When Pop Art exploded onto the international art scene more than a half-century ago, it won hearts and eyeballs with its splashy color, enthusiasm for daily life and sassy adaptation of design techniques more often used in advertising: flat patterns, bold lettering, simplified forms, really big images. In the early '60s when the world was still rebuilding after the devastation of World War II and the United States had not yet sunk deep into the quagmire of Vietnam, optimism was in the air and Pop Art carried it.

That sunny, youthful spirit still percolates in "Pop Art and Beyond," a show of 26 lithographs, etchings and screen prints by guys — and they are all guys — whose names constitute an all-star Pop team: Jasper Johns, Robert Rauschenberg, Roy Lichtenstein, Claes Oldenburg, James Rosenquist, Andy Warhol, Tom Wesselmann, Jim Dine, David Hockney, Robert Indiana, Alex Katz, Ed Ruscha, Wayne Thiebaud and their latter-day acolyte Julian Opie. (He was still in grade school in 1964, when Rauschenberg became the first American to win the Grand Prize at the Venice Biennale, and the torch was passed to the Pop generation.)

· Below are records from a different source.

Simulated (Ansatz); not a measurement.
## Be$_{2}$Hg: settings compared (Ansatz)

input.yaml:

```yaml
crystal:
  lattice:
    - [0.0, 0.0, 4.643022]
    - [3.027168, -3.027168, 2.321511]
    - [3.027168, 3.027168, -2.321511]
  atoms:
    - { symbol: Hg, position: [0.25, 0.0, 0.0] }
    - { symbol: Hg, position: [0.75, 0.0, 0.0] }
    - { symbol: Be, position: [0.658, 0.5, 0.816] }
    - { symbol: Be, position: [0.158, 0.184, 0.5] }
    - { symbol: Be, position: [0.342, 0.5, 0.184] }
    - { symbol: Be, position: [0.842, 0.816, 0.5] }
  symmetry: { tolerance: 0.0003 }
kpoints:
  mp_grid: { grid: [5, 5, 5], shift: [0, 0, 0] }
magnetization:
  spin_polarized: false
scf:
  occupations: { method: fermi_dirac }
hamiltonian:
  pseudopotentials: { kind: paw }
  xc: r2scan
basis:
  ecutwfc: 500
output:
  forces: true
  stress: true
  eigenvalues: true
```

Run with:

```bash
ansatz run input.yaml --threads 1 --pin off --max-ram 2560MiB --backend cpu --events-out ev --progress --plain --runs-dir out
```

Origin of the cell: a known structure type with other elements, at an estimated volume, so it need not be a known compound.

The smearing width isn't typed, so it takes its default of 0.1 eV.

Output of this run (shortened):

On loan from the 8,000-piece collection of Jordan Schnitzer of Portland, Ore., and on view at the Highpoint Center for Printmaking through March 29, the show is an attractive diversion that holds no surprises and breaks no unplowed ground. All of the artists are represented by subjects on which they long ago stamped their signatures: an American flag for Johns, Indiana's word "Love," a tray of cupcakes and doughnuts for Thiebaud, a Hockney swimming pool, a Dine heart, a lithe beauty for Katz, and so on. Cover the labels and the show would make a fun "Pop" quiz for a post-World War II art history class.

What recommends the exhibit is its iconic accessibility. Smartly displayed in Highpoint's sunny galleries, "Pop" is a primer for its period and would be a fine introduction for anyone unfamiliar with that moment in mostly American culture (Hockney and Opie are British, though the former was a longtime Los Angeles resident). While the subject matter was mostly branded by these artists early in their careers, the prints on view were made between 1967 and 2010, which allows for some unusual nuance.

Jasper Johns, for example, is represented by a tenderly innocent "Flag on Orange." An etching and aquatint he self-published in 1998, the image reprises a favorite subject — the American flag — as if it were a winsome party favor rather than the moody, thickly impastoed symbol he has often painted in white, gray or eye-tricking combos of orange and green as well as conventional red, white and blue. Smaller than a playing card and rendered in watery stripes and spots, the little flag floats in a sunny apricot sky. It's a lovely thing, so buoyant and pure it momentarily cleanses that tattered emblem of the patriotic gore that has accrued to it in the 60 years since Johns turned out his first version in 1954. That Johns, a U.S. Army vet born in 1930, can still see that flag through the eyes of a child says something hopeful about him, the country, or both.

Indiana's famous rendition of the word "Love" as a square of red letters on a blue and green ground still packs terrific punch in a notably crisp screen print. Thiebaud offers a lovely tray of pastry in squiggles of aqua, lavender and black from Crown Point press. Wesselmann, the ultimate Popster, delivers a twofer in his huge 1993 "Still Life With Liz," which pairs fruit and flowers with a portrait of Liz Taylor in the style of Andy Warhol. Next come enormous daisies by Warhol and a pair of Rauschenberg collages that neatly mash up photos of traditional art and contemporary life.

Rosenquist's "Silver Skies," a lithograph from 1970, is a sly depiction of three pastel funnels writhing below a silver miasma. A casual observer might read them as blue, yellow and pink ice cream cones; a North Dakotan like Rosenquist would more likely mean tornadoes.

For connoisseurs, one further benefit of "Pop and Beyond" is that the images have been produced at many of the country's leading print studios, including Universal Limited Art Editions, Crown Point, Tyler Graphics and other classic houses.

Also at Highpoint

Don't miss "Constructed Intimate Landscapes," a small, well-focused exhibit of recent intaglio/collages by St. Paul artist Pam Carberry, who produced them at Highpoint. Inspired by Minnesota landscapes that Carberry observes while running near her exurban St. Paul home, the prints are spot-on renderings of infinitely subtle light and atmospheric conditions (dawn mist, evening fog) in minimalist landscapes of long grasses, rippling water, silhouetted tree trunks. The delicacy of Carberry's exquisite tone poems belies the difficulty of their making. The show runs through March 28.